In this work, μc =150 mev, T = 300 K, and Γ=0.5 ps are used for the graphene parameters [16]. As shown in Fig. 1, the surface susceptibility calculated by the vector fitting method is in good agreement with the Kubo formula. Note that both the intraband and interband terms should be considered for the surface conductivity of graphene in the frequency range of interest; thus, a single-term Drude dispersion model-based GSTC-FDTD formulation [11] cannot be employed.

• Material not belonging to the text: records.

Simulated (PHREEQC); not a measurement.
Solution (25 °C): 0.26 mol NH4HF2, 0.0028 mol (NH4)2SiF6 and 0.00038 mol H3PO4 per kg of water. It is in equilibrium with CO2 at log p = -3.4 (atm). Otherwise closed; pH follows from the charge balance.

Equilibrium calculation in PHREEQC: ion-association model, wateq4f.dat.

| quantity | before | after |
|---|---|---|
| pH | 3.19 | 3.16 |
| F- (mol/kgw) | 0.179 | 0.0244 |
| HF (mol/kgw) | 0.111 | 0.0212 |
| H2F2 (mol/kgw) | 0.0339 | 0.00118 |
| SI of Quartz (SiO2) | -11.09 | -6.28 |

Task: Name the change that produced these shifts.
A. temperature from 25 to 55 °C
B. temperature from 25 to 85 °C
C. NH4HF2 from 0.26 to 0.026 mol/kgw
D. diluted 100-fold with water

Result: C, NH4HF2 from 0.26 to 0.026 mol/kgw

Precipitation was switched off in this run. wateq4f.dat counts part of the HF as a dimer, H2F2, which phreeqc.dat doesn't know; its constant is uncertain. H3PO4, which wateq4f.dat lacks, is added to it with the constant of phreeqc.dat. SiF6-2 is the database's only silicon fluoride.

Table 1 indicates the fitted pole-residue pairs obtained by the CCPR vector fitting method. The first and second pole-residue pairs are real-valued, while the others are complex conjugates. The mLor parameters can be obtained by converting the CCPR parameters by
a 0 , q = - 2 R e ( p q r q * ) , a1,q =2Re(rq), b0,q = |pq|2, b1,q =−2Re(pq), and b2,q =1 [19].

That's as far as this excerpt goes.